In Convex Optimization, Boyd & Vandenberghe 3.6 "Convexity with respect to generalized inequalities", example 3.46 says that : $\textbf{tr}(X^{-1})$ is matrix decreasing on $S^n_{++}$.
In the book, page 109 and 110
Which means if $X,Y$ are positive definite matrices, and $Y-X$ is positive semidefinite matrix, if $Y\neq X$, then $\textbf{tr}(X^{-1}) > \textbf{tr}(Y^{-1})$.
How to prove this? Thanks!
Form Convex optimization we know that $f(X)=\textbf{tr}(X^{-1})$ is convex on $S^n_{++}$.

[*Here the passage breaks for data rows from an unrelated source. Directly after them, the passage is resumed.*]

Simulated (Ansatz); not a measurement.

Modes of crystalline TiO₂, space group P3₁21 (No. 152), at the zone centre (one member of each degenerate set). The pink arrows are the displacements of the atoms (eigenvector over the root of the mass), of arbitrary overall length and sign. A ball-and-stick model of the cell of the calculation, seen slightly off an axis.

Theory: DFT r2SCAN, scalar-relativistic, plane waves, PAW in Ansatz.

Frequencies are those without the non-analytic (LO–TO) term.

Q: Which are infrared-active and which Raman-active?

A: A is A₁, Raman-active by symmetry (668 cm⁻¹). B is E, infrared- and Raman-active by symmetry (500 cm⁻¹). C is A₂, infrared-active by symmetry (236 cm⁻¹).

According to First-order condition: $f(X)\geq f(Y) + \nabla f(Y) \cdot (X-Y), \forall X,Y \in S_{++}^n$.
Which implies: $\textbf{tr}(X^{-1}) \geq \textbf{tr}(Y^{-1}) + \dfrac{\partial \textbf{tr}(Y^{-1})}{ \partial Y} \cdot (X-Y) = \textbf{tr}(Y^{-1}) + (-Y^{-2T}) \cdot (X-Y) = \textbf{tr}(Y^{-1}) + (Y^{-2T}) \cdot (Y-X) = \textbf{tr}(Y^{-1}) + \textbf{tr}(Y^{-2} \cdot (Y-X)) $.
$\textbf{tr}(Y^{-2} \cdot (Y-X)) \geq 0 $, since both $Y^{-2}$ and $(Y-X)$ are positive semidifinite matrices.
So $\textbf{tr}(X^{-1}) \geq \textbf{tr}(Y^{-1}) $, if $X,Y$ are positive definite and $Y-X$ is positive semidefinite.